H. Ammar and D. Mocanu, “Automatically Mapped Transfer Between Reinforcement Learning Tasks via Three-Way Restricted Boltzmann Machines,” Mach. Learn. …, 2013.
Existing reinforcement learning approaches are often hampered by learning tabula rasa. Transfer for reinforcement learning tackles this problem by enabling the reuse of previously learned results, but may require an inter-task mapping to encode how the previously learned task and the new task are related. This paper presents an autonomous framework for learning inter-task mappings based on an adaptation of restricted Boltzmann machines. Both a full model and a computationally efficient factored model are introduced and shown to be effective in multiple transfer learning scenarios.
Quotes & Notes
Re:Random or not
Unfortunately, learning in this model cannot be done with normal CD. The main reason is that if CD divergence was used as is, FTrRBM will learn to correlate random samples from the source task to random samples in the target. To tackle this problem, as well as ensure computational efficiency, a modified version of CD is proposed. In Parallel Contrastive Divergence (PCD), the data sets are first split into batches of samples. Parallel Markov chains run to a certain number of steps on each batch. At each step of the chain, the values of the derivatives are calculated and averaged to perform a learning step. This runs for a certain number of epochs. At the second iteration the same procedure is followed but with randomized samples in each of the batches. Please note that randomizing the batches is important to avoid fallacious matchings between source and target triplets.
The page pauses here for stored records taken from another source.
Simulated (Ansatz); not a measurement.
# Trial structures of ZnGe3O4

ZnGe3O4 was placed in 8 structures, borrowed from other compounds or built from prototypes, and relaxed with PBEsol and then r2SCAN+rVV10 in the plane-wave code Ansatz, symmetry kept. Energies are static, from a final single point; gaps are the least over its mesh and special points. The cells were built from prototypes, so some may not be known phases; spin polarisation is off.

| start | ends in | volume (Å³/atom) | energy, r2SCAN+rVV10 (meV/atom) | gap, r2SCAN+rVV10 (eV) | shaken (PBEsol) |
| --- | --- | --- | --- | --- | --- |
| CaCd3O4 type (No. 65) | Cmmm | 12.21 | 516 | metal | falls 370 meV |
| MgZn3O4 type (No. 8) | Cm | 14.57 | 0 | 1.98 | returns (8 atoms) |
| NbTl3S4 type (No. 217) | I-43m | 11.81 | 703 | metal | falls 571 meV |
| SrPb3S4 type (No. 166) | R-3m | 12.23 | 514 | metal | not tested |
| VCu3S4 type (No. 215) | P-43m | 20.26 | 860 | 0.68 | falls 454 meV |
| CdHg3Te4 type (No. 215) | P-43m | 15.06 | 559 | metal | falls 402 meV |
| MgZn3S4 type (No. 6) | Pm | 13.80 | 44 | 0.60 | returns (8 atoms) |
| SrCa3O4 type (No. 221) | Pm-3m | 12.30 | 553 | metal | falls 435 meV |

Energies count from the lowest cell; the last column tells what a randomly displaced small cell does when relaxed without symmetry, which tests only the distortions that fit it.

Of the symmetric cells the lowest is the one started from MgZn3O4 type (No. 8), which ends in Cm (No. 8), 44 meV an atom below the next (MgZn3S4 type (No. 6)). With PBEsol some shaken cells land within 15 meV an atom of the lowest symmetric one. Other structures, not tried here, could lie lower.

Re: End result is reconstruction
When FTrRBM learns, weights and biases are tuned to ensure a low reconstruction error between the original samples and the predicted ones from the model.
The source task is sampled greedily according to a (near-)optimal source task policy to acquire optimal state transitions.
The triplets are passed through the visible source layer of FTrRBM and are used to reconstruct initial target task samples at the visible target layer, effectively transferring samples from one task to another.